Continuing our series of blogs: Seven Deadly Sins that lead to regular and highly predictable failure on a range of topics.
Today we are focusing on Business Case Management, an organisational ritual that doesn’t seem to stem the tide of failure, despite the enormous amounts of time spent preparing them.
- Failing to maintain the business case. Many failures only come to light late on in delivery because most organisations do not track ongoing viability within the project or programme, or evolving changes in the environment
- Thinking that project success is about Time/Cost/Scope. Without including benefits and value, the time/cost/scope trilogy can be misleading for programmes in particular
- Forgetting that you have to deliver the change, not just get it past the approval committee. So much effort goes into gaining approval, it can come as quite a shock when it has to move from a document into delivery.
- Starting with assumptions on what the solution should be blinds you to the best options. So many projects and programmes go wrong because the solution was decided before the business case work started. The business case then becomes the justification for a way of doing it rather than a genuine options appraisal.
- Failing to fully engage stakeholders of the full impact the business case will have upon them. Consequently, on the way through the approvals process it is ambushed or once it goes into delivery, unexpected costs begin to emerge.
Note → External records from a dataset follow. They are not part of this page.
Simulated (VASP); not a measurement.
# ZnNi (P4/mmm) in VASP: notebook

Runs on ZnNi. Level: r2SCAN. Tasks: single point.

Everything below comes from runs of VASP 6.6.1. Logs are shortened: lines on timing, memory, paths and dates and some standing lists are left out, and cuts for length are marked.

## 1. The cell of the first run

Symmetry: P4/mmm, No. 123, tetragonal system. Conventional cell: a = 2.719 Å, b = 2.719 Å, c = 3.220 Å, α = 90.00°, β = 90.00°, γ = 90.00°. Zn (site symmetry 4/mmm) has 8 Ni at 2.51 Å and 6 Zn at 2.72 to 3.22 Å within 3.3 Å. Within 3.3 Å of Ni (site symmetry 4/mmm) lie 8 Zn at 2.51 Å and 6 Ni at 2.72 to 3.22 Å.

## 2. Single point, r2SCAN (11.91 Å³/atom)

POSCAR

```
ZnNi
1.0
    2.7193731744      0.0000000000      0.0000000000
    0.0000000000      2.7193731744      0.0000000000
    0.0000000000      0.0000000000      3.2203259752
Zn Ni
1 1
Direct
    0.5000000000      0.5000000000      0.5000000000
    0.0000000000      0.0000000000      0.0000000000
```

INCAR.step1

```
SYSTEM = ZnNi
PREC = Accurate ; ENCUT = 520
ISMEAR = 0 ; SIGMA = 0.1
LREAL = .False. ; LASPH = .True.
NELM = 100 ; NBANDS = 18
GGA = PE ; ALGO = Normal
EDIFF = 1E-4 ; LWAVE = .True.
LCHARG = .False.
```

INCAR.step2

- Hiding the full costs of the initiative will always lead to trouble. The costs of change are invariably underestimated in a business case in the hope that some unsuspecting party will pick up the bill.
- Failing to adequately apply risk rating to the costs or the benefits. Not risk rating both sides of the justification increases the risk of failure. Organisations are increasingly applying a risk mitigation to the costs, but few are applying a risk factor to the benefits. Either side can move up or down.